BRAZIL’S LEFT-WING government is set to back away from plans to set up a truth commission to investigate human rights abuses during the country’s military dictatorship after military chiefs strongly opposed the proposal.
The armed forces denounced the idea of a commission to investigate torture and other abuses committed when they ran the country between 1964 and 1985 as “excessively insulting, aggressive and vengeful”. The country’s civilian defence minister and the heads of the army, navy and air force all threatened to resign in protest if the move went ahead.
Faced with such opposition President Luiz Inácio Lula da Silva has sought to distance himself from his own government’s national human rights plan, which called for the setting up of the commission, saying he signed the plan into law at the Copenhagen summit without having read its contents.

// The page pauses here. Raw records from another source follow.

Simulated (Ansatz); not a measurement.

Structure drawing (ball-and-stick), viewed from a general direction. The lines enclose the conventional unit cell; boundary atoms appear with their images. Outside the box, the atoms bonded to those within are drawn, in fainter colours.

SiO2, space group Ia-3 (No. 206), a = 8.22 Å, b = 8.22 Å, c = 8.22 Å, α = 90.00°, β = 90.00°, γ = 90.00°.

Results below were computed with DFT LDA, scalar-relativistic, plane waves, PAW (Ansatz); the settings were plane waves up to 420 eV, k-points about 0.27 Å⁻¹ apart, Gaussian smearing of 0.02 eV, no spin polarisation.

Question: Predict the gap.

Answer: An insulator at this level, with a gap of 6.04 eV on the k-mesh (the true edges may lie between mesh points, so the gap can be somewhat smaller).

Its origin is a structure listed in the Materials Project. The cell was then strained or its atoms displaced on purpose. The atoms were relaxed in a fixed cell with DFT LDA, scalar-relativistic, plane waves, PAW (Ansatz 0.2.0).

On his return from his summer holiday on Monday the president started a review of the plan and reportedly is studying dropping its references to “political repression” as he searches for a way to avoid confrontation with the armed forces before he sends the final document to congress for approval in April.
Though far less bloody than its contemporaries in Argentina and Chile, the military dictatorship in Brazil oversaw 21 years of political oppression, which saw more than 400 left-wing activists “disappeared” and thousands more tortured and exiled.
A 1979 amnesty law protects both military officers and former guerrillas who fought against them from prosecution for activities during the period. Several prominent members of President Lula’s left-wing administration, including his chosen candidate to succeed him in elections later this year, are former guerrillas.
Paulo Vannuchi, the president’s human rights secretary and a former communist guerrilla, says he will resign if his plan is watered down. Mr Vannuchi has led a campaign to force the military to open archives on unresolved cases of persons who disappeared during their rule. To much scepticism, the military insists the relevant paperwork is either lost or destroyed.
Despite the return of civilian rule in 1985, Brazil’s military has been largely successful in resisting efforts to impose rigorous civilian oversight of its activities. Since the signing of the human rights plan, someone in the air force leaked a technical assessment conducted on bids to supply Brazil with its next generation of fighter aircraft.
The leak showed the air force favours awarding the multibillion contract to Sweden. The revelation was severely embarrassing for President Lula, who has already strongly come out in favour of buying France’s Rafale fighter in order to cement a deepening military alliance with Paris. The air force document questioned the value of the Rafale fighter, which is twice the price of Sweden’s Gripen jet.
As well as opposition from the military the new plan has also provoked opposition from Brazil’s Catholic Church, usually a government ally on human rights issues.
Brazil’s bishops fear the plan opens the way for the legalisation of abortion and gay marriage. Local media also expressed concern over plans to track media coverage and rank them according to commitment to human rights issues, a move denounced as a threat to press freedom.